The Bayesian approach to parameter estimation begins by considering parameters as random variables. Bayes’ theorem is applied to derive a distribution for the parameters conditional on the observed data. This “posterior” distribution is proportional to the likelihood function multiplied by a “prior” distribution for the parameters. The prior summarizes all information the researcher has on the parameter values prior to observing the data. Denoting the prior as \(\pi(\psi)\), the likelihood function as \(\mathcal{L}(Y_n \mid \psi)\), and the posterior as \(\pi(\psi \mid Y_n)\), we have

\[\pi(\psi \mid Y_n) \propto \mathcal{L}(Y_n \mid \psi) \pi(\psi)\]

The posterior distribution is the quantity of interest; the difficulty of working with it depends on the prior specified by the researcher and the likelihood function entailed by the selected model. In specific cases (for example the special case of “conjugate priors”) the analytic form of the posterior distribution can be found and used for analysis directly. More often the posterior is not available analytically so other methods must be used to explore its properties.

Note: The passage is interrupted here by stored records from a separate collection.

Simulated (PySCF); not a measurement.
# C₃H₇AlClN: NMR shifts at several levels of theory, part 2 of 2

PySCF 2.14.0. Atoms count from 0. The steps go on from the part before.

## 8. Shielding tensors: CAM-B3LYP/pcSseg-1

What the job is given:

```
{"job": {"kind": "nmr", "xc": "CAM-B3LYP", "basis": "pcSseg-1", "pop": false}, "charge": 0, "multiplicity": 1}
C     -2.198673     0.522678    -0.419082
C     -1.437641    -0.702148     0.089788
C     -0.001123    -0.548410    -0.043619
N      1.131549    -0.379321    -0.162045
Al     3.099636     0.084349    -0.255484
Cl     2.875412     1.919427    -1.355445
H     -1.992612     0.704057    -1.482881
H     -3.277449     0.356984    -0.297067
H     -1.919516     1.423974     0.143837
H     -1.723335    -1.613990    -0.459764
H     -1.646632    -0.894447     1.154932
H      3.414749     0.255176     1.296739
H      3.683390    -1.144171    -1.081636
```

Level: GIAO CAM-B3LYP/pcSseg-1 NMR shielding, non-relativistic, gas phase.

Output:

Posterior simulation is a method available when a procedure exists to sample from the posterior distribution even though the analytic form of the distribution may not be known. Posterior simulation considers drawing samples \(\psi_s, s=1 \dots S\). Under fairly weak conditions a law of large numbers can be applied so that, given the \(S\) samples, sample averages can be used to approximate population quantities

\[\frac{1}{S} \sum_{s=1}^S g(\psi_s) \to \int g(\psi) \pi(\psi \mid Y_n) d \psi = E_{\pi(\cdot \mid Y_n)} \left [ g(\psi) \right ]\]

For example, the posterior mean is often of interest and corresponds to \(g(\psi) = \psi\). Histograms can be used to examine the shapes of the marginal distributions of individual parameters.

It may seem that sampling from an unknown distribution is impossible, but MCMC methods allow the eventual sampling from an unknown distribution by applying an algorithm designed to ensure that the unknown distribution is an invariant distribution of a Markov chain. The Markov chain is initialized with an arbitrary value, and then a transition density, denoted \(f(\psi_s \mid \psi_{s-1})\), is applied to draw subsequent values conditional only on the previous value. The appropriate selection of the transition densities can usually ensure that there exists some value \(\hat s\) such that every subsequently drawn sample \(\psi_s, ~ s > \hat s\) is marginally distributed according to the unknown distribution of interest. [1] The two methods discussed below differ in the specification of the transition density.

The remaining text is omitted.